Jim Eagle and Joe Biden

Georgia has just enacted a law reforming and improving its voting processes. The reforms include such things as expanding weekend before Election Day voting from one Saturday and Sunday to two Saturdays and a county-level option to add a second Sunday. Instead of a hazy, subjective signature-matching bit of guesswork on absentee ballots, the State now requires a State-issued (for free) ID. It makes drop boxes mandatory, but they’re available only in in-person voting areas, they’re kept locked after hours, and they’re always under surveillance. The State now allows no-excuse absentee ballot voting.

This expansion of voter access and increased protection of the sanctity of an eligible voter’s vote is what President Joe Biden (D), in his…something…has termed “un-American,” “sick,” “pernicious.” He says, “This makes Jim Crow look like Jim Eagle.”

It would be sad, were it not so insulting and racist. This is, after all, Biden (along with his Progressive-Democrats, who with their silence if not their own hue and cry, agree with him) playing the race card (and thereby demonstrating their own racism), which they do because they can’t make a rationale argument for any of their policies.

And: for those keeping score at home, Jim Crow was a creation of the Democratic Party, as was the KKK, which Biden’s partner in the administration said was the equivalent of today’s ICE.

For those keeping further score at home, Georgia’s voter law compares with Biden’s home State of Delaware, which requires a shorter in-person voting period than does Georgia’s reformed law, to the point that Delaware does not allow in-person early voting at all. Delaware doesn’t allow no-excuse absentee ballot voting.

Another Model for Election Integrity Legislation

A short time ago, I posted a model out of Georgia that that State was enacting to protect the integrity of its election process, including its role in Federal elections. Here’s another model, this one from Arizona. This one, a collection of separate bills (what an innovation: small bills covering a single subject, instead of one huge, unreadable “omnibus” bill):

  • HB2792, which will prohibit the mass mailing of ballots to voters who have not requested one—and enforce the provision by making it a class five felony to violate it
  • HB2569, aims to prohibit the private funding of election activities. … Zuckerberg-funded nonprofits in turn “influenced the process for how elections go,” [State Representative Jake (R), who led the legislation’s passage,] Hoffman said. “And that is a bridge too far … that is something that we absolutely do not want.”
  • Other measures prohibit same-day voter registration, require hand count audits to be statistically significant with a 99% confidence level, and prevent government officials from modifying statutorily prescribed election deadlines—as was seen in many states ahead of last November’s election. [And which was a plain violation of our Federal Constitution.] The bill adds a class 6 felony for any violation of the latter provision.

The legislation now is in front of the Arizona Senate.

Imagine that—States in our federal governance structure moving to protect the sanctity of a citizen’s vote.
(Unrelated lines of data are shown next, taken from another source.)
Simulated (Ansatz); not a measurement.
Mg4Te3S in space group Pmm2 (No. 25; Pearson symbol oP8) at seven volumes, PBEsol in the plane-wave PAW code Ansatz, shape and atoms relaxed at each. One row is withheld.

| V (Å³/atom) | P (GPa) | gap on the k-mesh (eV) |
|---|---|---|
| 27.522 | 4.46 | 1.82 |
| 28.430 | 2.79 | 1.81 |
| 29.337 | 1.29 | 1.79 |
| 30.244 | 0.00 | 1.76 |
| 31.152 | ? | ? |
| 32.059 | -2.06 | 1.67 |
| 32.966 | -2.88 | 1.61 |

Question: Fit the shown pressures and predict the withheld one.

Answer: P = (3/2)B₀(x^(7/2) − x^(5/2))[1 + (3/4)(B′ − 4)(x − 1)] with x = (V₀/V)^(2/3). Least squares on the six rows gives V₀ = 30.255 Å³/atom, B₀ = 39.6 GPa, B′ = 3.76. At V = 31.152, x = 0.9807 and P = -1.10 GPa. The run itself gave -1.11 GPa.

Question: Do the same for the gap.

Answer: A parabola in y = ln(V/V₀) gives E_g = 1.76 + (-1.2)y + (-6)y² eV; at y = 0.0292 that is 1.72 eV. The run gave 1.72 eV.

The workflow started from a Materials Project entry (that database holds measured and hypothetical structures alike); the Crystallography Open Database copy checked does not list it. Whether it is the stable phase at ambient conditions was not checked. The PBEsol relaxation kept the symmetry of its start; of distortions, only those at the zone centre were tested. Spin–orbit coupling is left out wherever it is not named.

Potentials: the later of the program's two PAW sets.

The Left’s Assault on the Sanctity of Each American’s Vote

That assault is embodied in the Progressive-Democratic Party’s HR-1 bill that the House passed on cynical Party lines and sent along to the Senate. The extent of the assault was laid out by Hans von Spakovsky, one-time Federal Election Commission Commissioner ande former counsel to DoJ’s Assistant Attorney General for Civil Rights, in a Sunday Fox News editorial.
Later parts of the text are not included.